Ancient Greek apostrophe marking elision

Julian Bradfield via Unicode unicode at
Sun Jan 27 15:00:40 CST 2019

On 2019-01-27, Michael Everson via Unicode <unicode at> wrote:
> On 27 Jan 2019, at 05:21, Richard Wordingham <richard.wordingham at> wrote:
>> The closing single inverted comma has a different origin to the apostrophe.
> No, it doesn’t, but you are welcome to try to prove your assertion. 

As far as I can tell from the easily accessible literature, the
apostrophe derives from an in-line manuscript mark that is a point
with a tail, while the quotation marks derive from a marginal mark
shaped like an arrowhead (like modern guillemets). What is your story
about them?

>> Is someone going to tell me there is an advantage in treating "men's” as one word but "dogs'" as two?  As I've said, the argument for encoding English apostrophes as U+2019 is that even with adequate keyboards, users cannot be relied upon to distinguish U+02BC and U+2019 - especially with no feedback. A writing system should choose one and stick with it.  User unreliability forces a compromise.
> Polynesian users need to 02BC to be visually distinguished from 2019. European users don’t need the apostrophe to be visually distinguished from 2019. The edge case of “dogs’” doesn’t convince me. In all my years of typesetting I have never once noticed this, much less considered it a problem that needed fixing.

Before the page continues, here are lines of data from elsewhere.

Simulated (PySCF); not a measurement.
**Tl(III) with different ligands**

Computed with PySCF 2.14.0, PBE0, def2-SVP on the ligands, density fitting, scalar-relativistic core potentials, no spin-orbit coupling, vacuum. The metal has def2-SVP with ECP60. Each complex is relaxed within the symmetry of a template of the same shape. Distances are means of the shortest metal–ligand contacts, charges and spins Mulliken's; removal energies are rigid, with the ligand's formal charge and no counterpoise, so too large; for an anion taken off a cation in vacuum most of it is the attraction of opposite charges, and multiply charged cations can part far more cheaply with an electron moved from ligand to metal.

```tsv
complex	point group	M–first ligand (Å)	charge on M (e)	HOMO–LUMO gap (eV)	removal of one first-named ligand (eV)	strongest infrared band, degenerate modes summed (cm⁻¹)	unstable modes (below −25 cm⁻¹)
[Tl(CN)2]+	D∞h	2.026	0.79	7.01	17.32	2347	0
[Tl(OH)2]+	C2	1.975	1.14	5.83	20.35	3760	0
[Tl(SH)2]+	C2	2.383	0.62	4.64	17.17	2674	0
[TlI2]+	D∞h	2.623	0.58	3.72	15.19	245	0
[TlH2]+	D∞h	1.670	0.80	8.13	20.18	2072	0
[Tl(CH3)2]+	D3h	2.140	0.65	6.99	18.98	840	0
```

You have a very low opinion of Polynesian users. People (as opposed to
computers) use context to remove ambiguity. Before we had to interact
with pedantic computers, we were rarely confused by the typewriter-induced
confusion of 1 and l and 0 and O (or, indeed, the use of symmetrical
quotation marks).
Now a sensible orthographic choice for a language using comma-like
letters would be to use guillemets for quotation, and while I don't
know (there being precious few modern Polynesian materials online), I
would guess that the languages of French Polynesia do that.
If, like Hawaiian, you're stuck with English-style quotation marks for
historical reasons, an obvious typographic solution is to thin-space
them, French-style. (See previous thread!). That seems visually
preferable to relying on a small difference in size of what is already
a small letter compared to everything else on the page.